Thomas P. D’Agostino, administrator of the National Nuclear Security Administration, announced Friday that he will retire.

In a statement, D’Agostino said he will retire Jan. 18, the end of President Barack Obama’s first term. He has been NNSA administrator and undersecretary for nuclear security for more than five years as well as deputy administrator for defense programs for two years.

“After more than 36 years of service … my wife Beth and I have decided the timing is right for me to leave federal service,” D’Agostino said in a statement. “This was a difficult decision for me as I am committed to serving our country, committed to the missions of the NNSA, the Environmental Management Organization, the Office of Legacy Management, and I am committed to you in carrying out this mission. However, I have an equally important commitment to my wife and family and I am a strong believer that organizations are healthier when leadership changes on a periodic basis.”

D’Agostino visited Aiken and the Savannah River Site several times in his tenure with the NNSA. His most recent public trip was for the opening of the Biomass Cogeneration Facility in March of this year.

At SRS, the NNSA operates tritium facilities to supply and process tritium, a radioactive form of hydrogen gas that is a vital component of nuclear weapons. The Tritium Extraction Facility at SRS is the only source of new tritium for the U.S. nuclear weapons stockpile.

NNSA also oversees the construction and operation of the Mixed Oxide Fuel Fabrication Facility, the Pit Disassembly and Conversion Facility and the Waste Solidification Building.

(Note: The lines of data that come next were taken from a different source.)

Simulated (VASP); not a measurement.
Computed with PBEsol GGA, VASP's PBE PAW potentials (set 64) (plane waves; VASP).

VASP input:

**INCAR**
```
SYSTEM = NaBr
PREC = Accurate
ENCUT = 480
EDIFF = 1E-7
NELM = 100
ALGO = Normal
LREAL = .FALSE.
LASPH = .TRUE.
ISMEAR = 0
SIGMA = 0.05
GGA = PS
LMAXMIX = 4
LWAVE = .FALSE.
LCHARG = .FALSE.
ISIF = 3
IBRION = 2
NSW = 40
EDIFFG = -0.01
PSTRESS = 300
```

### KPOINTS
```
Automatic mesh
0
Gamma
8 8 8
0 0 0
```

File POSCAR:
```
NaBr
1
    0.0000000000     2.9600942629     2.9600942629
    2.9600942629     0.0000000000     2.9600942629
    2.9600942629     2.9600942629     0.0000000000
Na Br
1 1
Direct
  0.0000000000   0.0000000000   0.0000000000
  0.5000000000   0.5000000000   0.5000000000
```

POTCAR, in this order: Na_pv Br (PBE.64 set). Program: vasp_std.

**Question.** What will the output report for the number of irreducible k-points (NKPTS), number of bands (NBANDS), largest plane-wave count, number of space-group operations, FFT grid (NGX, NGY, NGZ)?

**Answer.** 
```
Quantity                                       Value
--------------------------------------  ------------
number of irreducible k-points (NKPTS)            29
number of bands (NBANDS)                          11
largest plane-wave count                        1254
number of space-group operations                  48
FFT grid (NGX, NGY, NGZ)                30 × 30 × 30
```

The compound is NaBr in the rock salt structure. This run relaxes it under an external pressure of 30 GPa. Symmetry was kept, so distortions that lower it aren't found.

“From the reactor room on the U.S.S. Skipjack to the Roosevelt Room at the White House, Tom D’Agostino has proven himself to be a talented leader, a trusted adviser and a true confidant,” Energy Secretary Dr. Stephen Chu said. “Rising through the ranks of the U.S. Navy and then leading our nuclear security efforts here at the Department of Energy, Tom has devoted 36 years to serving and protecting the American people. He has done so with a sense of purpose that reminds us all why public service is a noble profession.”

A new undersecretary must be nominated by President Obama and approved by the Senate.

“Until the time when a fully confirmed administrator and undersecretary is in place, I ask that you give your full support to Neile Miller as she takes on the role of acting administrator and acting undersecretary for nuclear security,” D’Agostino said. Miller is the principal deputy administrator for the NNSA and the No. 2 in that organizations leadership hierarchy.

Under his watch, we have eliminated or secured hundreds of nuclear weapons worth of nuclear materials,” Chu said of D’Agostino’s work. “We have reduced the number of deployed warheads to the lowest level since the 1950s – an approximate reduction of 85 percent from the darkest days of the Cold War – while successfully maintaining the safety, security and effectiveness of a shrinking stockpile. Through EM (environmental management), we have permanently cleaned up 690 square miles of contaminated land – an area more than 30 times the size of Manhattan – and completed the cleanup of 22 transuranic waste sites across the nation, permanently eliminating an environmental risk at these sites and reducing the cost of monitoring and storing this waste.”